While both have owned the sport for 15 years, the iconic QBs could not look more different today. Despite dwelling in the same area of the career arc, Brady looks and plays like a young gun, ravenous for another ring despite the glittering set on his four fingers.
Manning is the ultimate icon in repose. His flat nose and hunched profile, braces bulging from his knees, and four surgeries on his neck have rendered him a shadow of his former eminence. His passes wobble like a foam football in a dust storm. You can time his deep ball and 40-yard dash with a sundial.
But Manning is here, 60 minutes from the Super Bowl, every bit as close as Brady. He may not be nearly as polished or virile as Brady, but Manning is still the envy of at least 28 starting quarterbacks who would love to be exactly where he is today.
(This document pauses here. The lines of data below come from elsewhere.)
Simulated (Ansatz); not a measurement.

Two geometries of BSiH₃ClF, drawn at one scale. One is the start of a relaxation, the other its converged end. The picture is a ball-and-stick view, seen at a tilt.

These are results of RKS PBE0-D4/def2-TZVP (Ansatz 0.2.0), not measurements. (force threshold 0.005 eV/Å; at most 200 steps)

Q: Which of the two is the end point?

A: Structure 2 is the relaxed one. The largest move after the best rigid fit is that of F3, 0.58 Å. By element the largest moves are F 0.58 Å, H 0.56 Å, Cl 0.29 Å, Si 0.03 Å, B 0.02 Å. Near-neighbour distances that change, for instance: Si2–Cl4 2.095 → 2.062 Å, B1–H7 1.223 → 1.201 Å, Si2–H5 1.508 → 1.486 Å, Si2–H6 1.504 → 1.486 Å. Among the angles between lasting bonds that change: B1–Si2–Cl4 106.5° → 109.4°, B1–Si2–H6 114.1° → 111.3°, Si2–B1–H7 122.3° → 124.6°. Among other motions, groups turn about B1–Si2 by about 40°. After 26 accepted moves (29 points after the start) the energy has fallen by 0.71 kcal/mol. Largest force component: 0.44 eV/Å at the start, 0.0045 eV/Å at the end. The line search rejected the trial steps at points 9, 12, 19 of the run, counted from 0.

Denver is now a more traditional team, and relies on the run and an ornery defense. Indeed, on the game-winning drive against the Pittsburgh Steelers on Sunday, Manning threw just three passes. Overall, he completed 21 passes for 222 yards and no touchdowns. All-world wideouts Emmanuel Sanders and Demaryius Thomas caught a combined nine passes. Meanwhile, the Broncos handed the ball to C.J. Anderson and Ronnie Hillman a total of 31 times. While Brady clearly carries the Patriots, the overwhelming sense is that the Denver defense carries the quarterback.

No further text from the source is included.